Let’s clear this up. We hire law students fresh out of college to work in state and federal bureaucracy as regulators. To attract this talent, we offer to pay part of the costs of your tuition loan. We deliberately hire these so-called ‘hard workers’ because it’s hard to keep current regulators when big corporations always offer such regulatory employees jobs at much higher wages and with good benefits. These young employees are outgunned and outmatched by their former managers within the bureaucracy who definitely know the ropes and now work on the other side (the revolving door problem is alive and well in our regulatory bureaucracies).

Most of these law students enter their regulatory jobs having been brainwashed that corporations are bad, the top 1% are bad, capitalism is evil, and they can fix the world by regulating the enemy. That’s the big problem I see with our regulatory bureaucracy, and mind you, as a former franchisor of a national company, I got to see this nonsense firsthand – it was disgusting. Often when regulators didn’t have a case, they would dig and dig until they could create one and were very proud of themselves for doing so.

Manufacturing (dot) net had an interesting article titled; “Feds move forward by asking states to track auto emissions,” by Kathleen Ronayne of the Associated Press, who stated, “Fed officials require states to track vehicle emissions at federal highways, after months of delays. California and 7 other states sued. The rules require the state DOT to track greenhouse gas emissions on the highway by looking at gas purchased and miles driven on highways Then states must set emissions targets Car and truck emissions account for 27% of total greenhouse emissions.

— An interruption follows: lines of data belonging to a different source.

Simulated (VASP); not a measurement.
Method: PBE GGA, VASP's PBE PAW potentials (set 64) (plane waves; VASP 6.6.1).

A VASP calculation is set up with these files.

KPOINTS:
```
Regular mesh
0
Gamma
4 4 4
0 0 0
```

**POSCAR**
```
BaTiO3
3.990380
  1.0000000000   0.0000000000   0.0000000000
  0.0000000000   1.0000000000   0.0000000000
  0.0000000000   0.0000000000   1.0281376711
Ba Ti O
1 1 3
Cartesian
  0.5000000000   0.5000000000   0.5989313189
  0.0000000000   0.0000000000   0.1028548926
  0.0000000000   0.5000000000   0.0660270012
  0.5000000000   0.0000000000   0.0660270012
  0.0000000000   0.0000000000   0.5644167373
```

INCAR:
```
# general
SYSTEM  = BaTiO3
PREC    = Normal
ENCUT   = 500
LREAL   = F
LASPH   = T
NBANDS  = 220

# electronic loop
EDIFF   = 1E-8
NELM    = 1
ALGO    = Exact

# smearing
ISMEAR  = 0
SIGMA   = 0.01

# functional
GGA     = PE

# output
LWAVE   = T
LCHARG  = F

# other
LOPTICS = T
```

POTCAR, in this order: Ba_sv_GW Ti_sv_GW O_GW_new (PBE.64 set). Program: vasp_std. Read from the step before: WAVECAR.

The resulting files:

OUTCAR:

No, I don’t just rely on what I read to form my opinions or cloud my observations, you see, I have personally experienced the bubble of bureaucracy countless times in my business career. What prompted me to write this article was that I was clearing out old paperwork from one of my businesses, old stuff that is no longer relevant. The volume of paperwork was bewildering, the amount of time that had gone before was unfathomable. Sometimes when you’re in the middle of it all you don’t realize it, but looking back now, oh my gosh! Think of all those hours and dollars spent, money and time, that I should have been using to expand my business.

Of course, I know that no one in the regulatory bureaucracy cares, after all, they don’t even believe in capitalism, free markets, or my right to free contract. It is astonishing that our population is so naive as to think that we need more regulations on companies, and yet they complain about prices, jobs, economic taxes or the slowness of their investments.